People v. Brown

People v Brown (2018 NY Slip Op 02964)
People v Brown
2018 NY Slip Op 02964
Decided on April 27, 2018
Appellate Division, Fourth Department
Published by New York State Law Reporting Bureau pursuant to Judiciary Law § 431.
This opinion is uncorrected and subject to revision before publication in the Official Reports.

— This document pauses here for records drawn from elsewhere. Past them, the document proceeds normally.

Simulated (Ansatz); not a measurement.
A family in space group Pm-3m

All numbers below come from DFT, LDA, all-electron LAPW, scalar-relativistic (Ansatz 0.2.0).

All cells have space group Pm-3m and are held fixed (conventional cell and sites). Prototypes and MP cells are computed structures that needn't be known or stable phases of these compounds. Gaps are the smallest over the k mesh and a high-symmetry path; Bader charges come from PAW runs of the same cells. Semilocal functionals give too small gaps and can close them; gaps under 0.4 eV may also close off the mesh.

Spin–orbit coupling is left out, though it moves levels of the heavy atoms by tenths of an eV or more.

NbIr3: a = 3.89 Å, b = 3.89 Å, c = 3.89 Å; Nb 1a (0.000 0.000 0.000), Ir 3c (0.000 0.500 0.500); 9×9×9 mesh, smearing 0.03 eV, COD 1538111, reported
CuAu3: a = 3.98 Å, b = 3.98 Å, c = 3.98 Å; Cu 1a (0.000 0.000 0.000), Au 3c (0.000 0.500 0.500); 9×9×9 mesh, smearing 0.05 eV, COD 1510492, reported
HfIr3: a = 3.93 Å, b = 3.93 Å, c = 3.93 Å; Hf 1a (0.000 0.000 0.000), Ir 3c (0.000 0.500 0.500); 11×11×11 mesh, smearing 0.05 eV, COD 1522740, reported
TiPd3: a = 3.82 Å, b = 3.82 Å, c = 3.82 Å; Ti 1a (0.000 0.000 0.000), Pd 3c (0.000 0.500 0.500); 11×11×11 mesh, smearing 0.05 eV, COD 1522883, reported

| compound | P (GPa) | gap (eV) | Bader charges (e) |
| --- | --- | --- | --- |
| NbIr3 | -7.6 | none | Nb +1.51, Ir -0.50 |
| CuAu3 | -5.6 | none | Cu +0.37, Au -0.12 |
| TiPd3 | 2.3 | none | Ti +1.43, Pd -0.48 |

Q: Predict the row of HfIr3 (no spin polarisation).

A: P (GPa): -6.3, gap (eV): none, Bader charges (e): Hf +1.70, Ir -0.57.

Decided on April 27, 2018 SUPREME COURT OF THE STATE OF NEW YORK Appellate Division, Fourth Judicial Department
PRESENT: WHALEN, P.J., SMITH, PERADOTTO, CARNI, AND DEJOSEPH, JJ.

407 KA 15-01324

[*1]THE PEOPLE OF THE STATE OF NEW YORK, RESPONDENT,

v

WALTER BROWN, DEFENDANT-APPELLANT.




FRANK H. HISCOCK LEGAL AID SOCIETY, SYRACUSE (PIOTR BANASIAK OF COUNSEL), FOR DEFENDANT-APPELLANT.

WILLIAM J. FITZPATRICK, DISTRICT ATTORNEY, SYRACUSE (JAMES P. MAXWELL OF COUNSEL), FOR RESPONDENT.



Appeal from a judgment of the Onondaga County Court (Thomas J. Miller, J.), rendered August 1, 2014. The judgment convicted defendant, upon his plea of guilty, of criminal possession of a weapon in the second degree.

It is hereby ORDERED that the judgment so appealed from is unanimously affirmed.

Memorandum: On appeal from a judgment convicting him upon his plea of guilty of criminal possession of a weapon in the second degree (Penal Law § 265.03 [3]), defendant contends that his waiver of the right to appeal is not valid, and he challenges the severity of the sentence. Although we agree with defendant that the waiver of the right to appeal is invalid because the perfunctory inquiry made by County Court was "insufficient to establish that the court engage[d] the defendant in an adequate colloquy to ensure that the waiver of the right to appeal was a knowing and voluntary choice' " (People v Brown, 296 AD2d 860, 860 [4th Dept 2002], lv denied 98 NY2d 767 [2002]; see People v Hamilton, 49 AD3d 1163, 1164 [4th Dept 2008]), we nevertheless conclude that the sentence is not unduly harsh or severe.